Conduct, reliance, and proximity, however, are conceptually distinct; by blending them together, Justice Kennedy’s opinion makes something of a doctrinal mishmash. The dish is tasty enough to those who dislike strong securities class actions, with abundant probusiness dicta adding ample spice. But the recipe has few serious academic defenders, even among those who like its outcome, and has been the object of disgust for those who do not. The standard account is that the Court was, yet again, showing its reflexive antipathy toward private securities class actions, throwing whatever was at hand into the pot in order to achieve a business-friendly result. As we shall see, most lower courts have read Stoneridge as doing little more than truncating third-party liability via an especially strict reliance requirement.

My sense is that both courts and commentators have paid too much attention to the dicta and too little to the holding. Though I, too, would have decided the case differently, the substance of the academic criticism and the unimaginative way lower courts have read and applied the Court’s teachings are too simple. In Stoneridge, as in the two other most recent Supreme Court decisions addressing securities class actions, Tellabs the Court articulated a more moderate test than it might have, even though all three held for the defendants. Pure antipathy toward securities class action plaintiffs presumably would have led to more extreme holdings, which suggests that something different is going on.

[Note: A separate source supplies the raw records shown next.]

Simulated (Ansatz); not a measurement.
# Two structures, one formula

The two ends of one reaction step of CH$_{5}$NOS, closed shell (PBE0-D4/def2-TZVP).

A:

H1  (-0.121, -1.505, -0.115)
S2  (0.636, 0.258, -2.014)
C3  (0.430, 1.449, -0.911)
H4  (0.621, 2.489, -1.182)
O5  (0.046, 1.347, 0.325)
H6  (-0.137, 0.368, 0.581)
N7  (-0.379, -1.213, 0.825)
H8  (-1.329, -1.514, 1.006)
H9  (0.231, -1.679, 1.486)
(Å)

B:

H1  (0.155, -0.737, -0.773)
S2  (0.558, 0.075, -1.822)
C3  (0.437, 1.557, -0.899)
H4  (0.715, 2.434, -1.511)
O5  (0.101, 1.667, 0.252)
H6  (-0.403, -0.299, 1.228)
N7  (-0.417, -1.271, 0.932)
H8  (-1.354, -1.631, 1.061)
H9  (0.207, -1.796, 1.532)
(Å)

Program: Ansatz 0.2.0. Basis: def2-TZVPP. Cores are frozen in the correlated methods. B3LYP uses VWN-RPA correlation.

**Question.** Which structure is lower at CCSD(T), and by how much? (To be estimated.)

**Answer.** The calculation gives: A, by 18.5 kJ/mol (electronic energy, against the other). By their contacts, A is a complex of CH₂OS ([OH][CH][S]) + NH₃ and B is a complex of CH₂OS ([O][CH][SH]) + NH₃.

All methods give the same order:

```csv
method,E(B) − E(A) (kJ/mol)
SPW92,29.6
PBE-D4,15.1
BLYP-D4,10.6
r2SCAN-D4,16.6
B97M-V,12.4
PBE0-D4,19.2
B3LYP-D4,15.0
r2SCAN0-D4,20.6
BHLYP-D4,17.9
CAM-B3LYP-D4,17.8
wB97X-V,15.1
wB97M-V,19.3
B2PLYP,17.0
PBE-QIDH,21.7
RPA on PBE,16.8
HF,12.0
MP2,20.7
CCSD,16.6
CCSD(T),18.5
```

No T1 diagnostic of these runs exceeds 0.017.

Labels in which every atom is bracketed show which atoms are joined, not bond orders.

In this Article, I offer a novel reading of Stoneridge. There is a respectable idea at work in the opinion, which we can refine. The Court’s choice of reliance as the crucial element indicates the Court’s comfort with having different liability outcomes in Rule 10b-5 cases depending on whether the action is an SEC enforcement or criminal prosecution (where reliance is not required) or private litigation (where it is). Why might such a distinction make sense? One possible answer comes by considering the extraordinary nature of the liability in private fraud-on-the-market cases, which is based on the aggregate claims of all those who bought or sold from the time of the alleged primary misrepresentations to the date of corrective disclosure. This figure can be staggeringly large, yet disconnected from any meaningful reliance-in-fact requirement. Even if the underlying conduct was wrongful, making a defendant pay such a large amount can seem severely disproportionate. By contrast, in SEC enforcement actions, the monetary penalty varies based on a set of factors specifically tied to the gravity of the wrongdoing. In Part I, I expand on this idea and make my main argument: that by emphasizing remoteness and attenuation in the context of private securities litigation, Stoneridge reinvigorates the idea of duty as a limitation on liability to open-market investors in order to constrain the unique liability risk that defendants face.